Verisk Analytics, Inc. (VRSK - Free Report) is scheduled to report second-quarter 2019 results on Jul 30, after market close.
While strength across all segments should boost the company’s top line, the bottom line is likely to be positively impacted by solid organic growth and contribution from acquisitions.
So far this year, shares of Verisk have gained 37.8%, outperforming the 37% rise of the industry it belongs to and 18.8% increase of the Zacks S&P 500 composite.
Let’s check out the expectations in detail.
Segmental Growth to Drive the Top Line
Verisk’s revenues are likely to be driven by strength across each of the three business segments — Insurance, Energy and Specialized Markets and Financial Services. The Zacks Consensus Estimate for second-quarter 2019 revenues stands at $645.01 million, indicating growth of 7.3% from the year-ago reported figure. In first-quarter 2019, total revenues of $625 million increased 7.5% year over year.
The consensus estimate for Insurance segment revenues is pegged at $463 million, indicating growth of 7.9% from the prior-year reported figure. Segment revenues are expected to be driven by strength across its two units — Underwriting & rating and Claims.
While strength in the company’s industry-standard insurance programs, property-specific underwriting and catastrophe modeling solutions should boost Underwriting & rating revenues, Claims revenues are likely to benefit from repair cost estimating, claims analytics, and remote imagery solutions revenues.
The consensus mark for Energy and Specialized Markets segment revenues is pegged at $136 million, indicating 4.6% increase from the year-ago reported figure. Revenues from environmental health and safety services, market and cost intelligence solutions and core research are expected to aid the segment.
The consensus estimate for Financial Services segment revenues is pegged at $43.55 million, indicating year-over-year growth of 3.7%. The segment should benefit from solid growth in spend-informed analytics and portfolio management, which is likely to be partially offset by weakness in enterprise data management solutions.
Organic Growth & Acquisitions to Drive Bottom Line
Verisk’s bottom line should benefit from solid organic growth, contribution from acquisitions and lower share count, which are likely to be partially offset by higher depreciation and amortization expense and higher effective tax rate.

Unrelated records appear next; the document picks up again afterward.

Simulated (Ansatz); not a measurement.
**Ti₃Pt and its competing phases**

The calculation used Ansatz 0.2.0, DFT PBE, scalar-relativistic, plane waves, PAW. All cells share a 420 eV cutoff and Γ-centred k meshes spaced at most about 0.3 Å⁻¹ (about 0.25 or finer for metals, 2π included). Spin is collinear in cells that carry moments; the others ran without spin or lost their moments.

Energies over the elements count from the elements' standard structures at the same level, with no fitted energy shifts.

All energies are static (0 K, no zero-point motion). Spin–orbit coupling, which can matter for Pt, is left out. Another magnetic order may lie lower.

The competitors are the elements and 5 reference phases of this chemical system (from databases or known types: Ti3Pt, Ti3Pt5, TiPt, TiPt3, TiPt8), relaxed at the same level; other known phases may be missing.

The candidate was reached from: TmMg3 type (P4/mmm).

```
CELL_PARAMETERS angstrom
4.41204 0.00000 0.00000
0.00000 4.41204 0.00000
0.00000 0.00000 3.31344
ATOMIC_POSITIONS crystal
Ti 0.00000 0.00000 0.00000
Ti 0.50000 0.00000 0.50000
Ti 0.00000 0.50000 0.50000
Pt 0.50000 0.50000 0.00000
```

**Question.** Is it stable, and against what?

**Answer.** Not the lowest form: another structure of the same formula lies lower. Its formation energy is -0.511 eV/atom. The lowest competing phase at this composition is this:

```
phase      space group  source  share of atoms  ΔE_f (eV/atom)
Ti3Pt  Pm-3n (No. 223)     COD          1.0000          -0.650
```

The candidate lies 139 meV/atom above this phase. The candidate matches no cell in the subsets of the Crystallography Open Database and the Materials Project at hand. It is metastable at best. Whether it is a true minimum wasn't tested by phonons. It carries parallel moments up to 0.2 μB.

The Zacks Consensus Estimate for earnings in the to-be-reported quarter is pegged at $1.11 per share, indicating growth of 4.7% from the year-ago quarter reported figure. In first-quarter 2019, adjusted earnings of $1.03 per share increased 9.6% year over year.
Our Model Suggests a Beat
Please note that according to the Zacks model, a company with a Zacks Rank #1 (Strong Buy), 2 (Buy) or 3 (Hold) has a good chance of beating estimates if it also has a positive Earnings ESP. Zacks Rank #4 (Sell) or 5 (Strong Sell) stocks are best avoided, especially if the companies are witnessing negative estimate revisions. You can uncover the best stocks to buy or sell before they’re reported with our Earnings ESP Filter.
Verisk has a Zacks Rank #3 and an Earnings ESP of +0.10%, a combination that increases the odds of an earnings beat.
Other Stocks to Consider
Here are a few stocks from the broader Zacks Business Services sector that investors may also consider as our model shows that these have the right combination of elements to beat on second-quarter 2019 earnings:
S&P Global (SPGI - Free Report) has an Earnings ESP of +0.94% and a Zacks Rank #2. The company is slated to report results on Aug 1. You can see the complete list of today’s Zacks #1 Rank stocks here.
Clean Harbors (CLH - Free Report) has an Earnings ESP of +3.23% and a Zacks Rank #3. The company is slated to report results on Jul 31.
Green Dot (GDOT - Free Report) has an Earnings ESP of +0.89% and a Zacks Rank #3. The company is slated to release results on Aug 7.